USACO 2007 March Contest, Silver Problem 1. Cow Traffic

PROBLEM

The bovine population boom down on the farm has caused serious congestion on the cow trails leading to the barn. Farmer John has decided to conduct a study to find the bottlenecks in order to relieve the 'traffic jams' at milking time.

The pasture contains a network of M (1 ≤ M ≤ 50,000) one-way trails, each of which connects exactly two different intersections from the set of N (1 ≤ N ≤ 5,000) intersections conveniently numbered 1..N; the barn is at intersection number N. Each trail connects one intersection point to another intersection point with a higher number. As a result, there are no cycles and, as they say on the farm, all trails lead to the barn. A pair of intersection points might be connected by more than one trail.

During milking time rush hour, the cows start from their respective grazing locations and head to the barn. The grazing locations are exactly those intersection points with no trails connecting into them. Each cow traverses a 'path', which is defined as a sequence of trails from a grazing location to the barn.

Help FJ finding the busiest trail(s) by computing the largest number of possible paths that contain any one trail. The answer is guaranteed to fit in a signed 32-bit integer.

INPUT FORMAT:

Line 1: Two space-separated integers: N and M.

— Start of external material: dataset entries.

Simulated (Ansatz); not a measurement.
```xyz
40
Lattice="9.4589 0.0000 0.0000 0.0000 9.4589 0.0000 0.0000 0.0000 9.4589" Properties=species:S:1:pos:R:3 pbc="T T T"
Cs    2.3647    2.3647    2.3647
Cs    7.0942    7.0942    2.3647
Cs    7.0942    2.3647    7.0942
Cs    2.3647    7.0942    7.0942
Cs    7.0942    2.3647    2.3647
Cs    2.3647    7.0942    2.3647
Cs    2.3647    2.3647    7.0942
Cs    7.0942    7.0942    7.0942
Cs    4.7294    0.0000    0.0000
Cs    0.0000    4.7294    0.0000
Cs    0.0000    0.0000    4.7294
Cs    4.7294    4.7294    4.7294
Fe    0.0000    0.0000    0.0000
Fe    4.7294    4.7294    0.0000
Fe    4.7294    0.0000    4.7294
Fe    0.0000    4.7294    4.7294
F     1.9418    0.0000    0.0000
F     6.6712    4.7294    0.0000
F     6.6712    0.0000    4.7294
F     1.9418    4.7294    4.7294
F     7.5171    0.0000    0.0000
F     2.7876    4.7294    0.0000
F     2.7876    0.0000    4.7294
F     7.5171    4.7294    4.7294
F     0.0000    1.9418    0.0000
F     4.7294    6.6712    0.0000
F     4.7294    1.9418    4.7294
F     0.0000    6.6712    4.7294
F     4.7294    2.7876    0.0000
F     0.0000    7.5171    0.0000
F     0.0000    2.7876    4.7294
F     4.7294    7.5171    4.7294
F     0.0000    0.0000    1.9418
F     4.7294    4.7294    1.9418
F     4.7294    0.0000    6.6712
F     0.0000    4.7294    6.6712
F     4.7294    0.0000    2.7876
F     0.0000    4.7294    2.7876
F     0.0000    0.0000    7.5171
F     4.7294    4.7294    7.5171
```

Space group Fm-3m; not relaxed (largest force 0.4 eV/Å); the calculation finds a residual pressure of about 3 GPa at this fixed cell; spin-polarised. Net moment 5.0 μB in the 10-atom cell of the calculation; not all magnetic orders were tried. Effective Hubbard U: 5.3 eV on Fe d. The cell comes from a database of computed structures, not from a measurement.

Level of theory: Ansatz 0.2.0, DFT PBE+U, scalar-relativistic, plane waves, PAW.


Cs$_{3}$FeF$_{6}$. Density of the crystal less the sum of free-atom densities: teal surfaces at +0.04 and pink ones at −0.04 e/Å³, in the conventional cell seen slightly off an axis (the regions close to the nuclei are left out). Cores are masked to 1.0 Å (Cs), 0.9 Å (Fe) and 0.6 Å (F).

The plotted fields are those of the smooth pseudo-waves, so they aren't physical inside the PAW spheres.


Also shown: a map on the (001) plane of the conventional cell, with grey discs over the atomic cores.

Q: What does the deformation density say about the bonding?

Lines 2..M+1: Two space-separated intersection points.

OUTPUT FORMAT:

Line 1: The maximum number of paths passing through any one trail.

SAMPLE INPUT

7 7
1 3
3 4
3 5
4 6
2 3
5 6
6 7

SAMPLE OUTPUT

4 

 

USACO ANALYSIS

USACO MAR07 Problem 'traffic' Analysis

by Kaan Soral, Onur Soral and Cihat Imamoglu from Turkey

Problem: The problem is straightforward: what is edge on which maximum number of paths pass? It can be any edge of the graph, the problem is to find the number of the maximum paths. Note that the edge might appear closer to the cow's pastures than the barn; the path might be in the middle of the 'graph'.

A path always starts from a source node which has an in-degree of zero and it ends at the sink, which is always N.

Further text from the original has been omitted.